My Honda Fit needed some repairs (valve adjustment, transmission fluid and oil change, tire rotation, driver side mirror wiring harness, and visor clip) so I had to figure out how to get to and from the dealership twice this past week.
I decided the most efficient solution was to drive to the Honda shop after work and bring my bicycle along. Then I could drop off my car and use the bike as transportation to get back home. When my car was ready for pick-up later in the week, I would repeat this in reverse, i.e., ride my bike back to the dealership, then drive the car and bicycle back home together.
Since I would be making essentially the same trip by both car and bike several times I jotted down some numbers:
- by car it was a 9.1 mile one-way trip (mostly on highway 101) and took me all of 13 minutes.
- by bicycle it was a 10.6 mile one-way trip (mostly on bike paths and back roads) and took me 46 minutes.
Adjusting for the mileage difference, the bike ride was almost exactly three times less efficient in getting me from point A to point B. But it’s probably more accurate to just say the bicycle was three times more time consuming.
Examining the bike’s efficiency (in isolation) is problematic. One can argue that all the time and energy spent riding the bike should count against the car. If one expands the boundary conditions of this hypothetical efficiency equation, you realize my bicycle riding was only necessary because of the needed automotive repairs!

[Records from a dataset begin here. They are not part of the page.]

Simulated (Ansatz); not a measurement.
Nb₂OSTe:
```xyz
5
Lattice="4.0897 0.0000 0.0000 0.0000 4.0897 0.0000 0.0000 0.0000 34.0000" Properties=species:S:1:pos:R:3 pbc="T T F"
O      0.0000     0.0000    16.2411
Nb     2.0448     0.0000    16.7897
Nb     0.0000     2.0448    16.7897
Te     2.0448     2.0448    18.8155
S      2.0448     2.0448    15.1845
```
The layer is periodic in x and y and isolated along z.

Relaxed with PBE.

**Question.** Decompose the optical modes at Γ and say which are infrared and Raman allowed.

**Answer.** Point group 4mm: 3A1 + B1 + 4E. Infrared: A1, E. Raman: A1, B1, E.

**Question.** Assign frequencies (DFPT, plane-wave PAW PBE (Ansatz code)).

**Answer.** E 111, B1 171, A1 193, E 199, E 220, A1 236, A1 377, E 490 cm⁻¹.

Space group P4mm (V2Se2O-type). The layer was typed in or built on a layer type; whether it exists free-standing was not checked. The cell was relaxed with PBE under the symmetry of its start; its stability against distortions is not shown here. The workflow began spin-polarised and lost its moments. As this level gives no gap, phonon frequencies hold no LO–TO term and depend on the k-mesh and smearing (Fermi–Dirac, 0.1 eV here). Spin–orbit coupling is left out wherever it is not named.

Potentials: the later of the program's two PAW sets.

However, in the process of bicycling this route twice in one week, I enjoyed myself quite a bit, got some needed post-work exercise, and became more acquainted with Marin bike paths and the new bicycle and pedestrian tunnel that opened last year, connecting Larkspur and San Rafael.
So what now? Do I register this joy and satisfaction on the bike’s or the automobile’s side of the ledger?
Now I’m really confused.
Anyhow, the picture above is in Mill Valley. Gotta love the classic VW bus.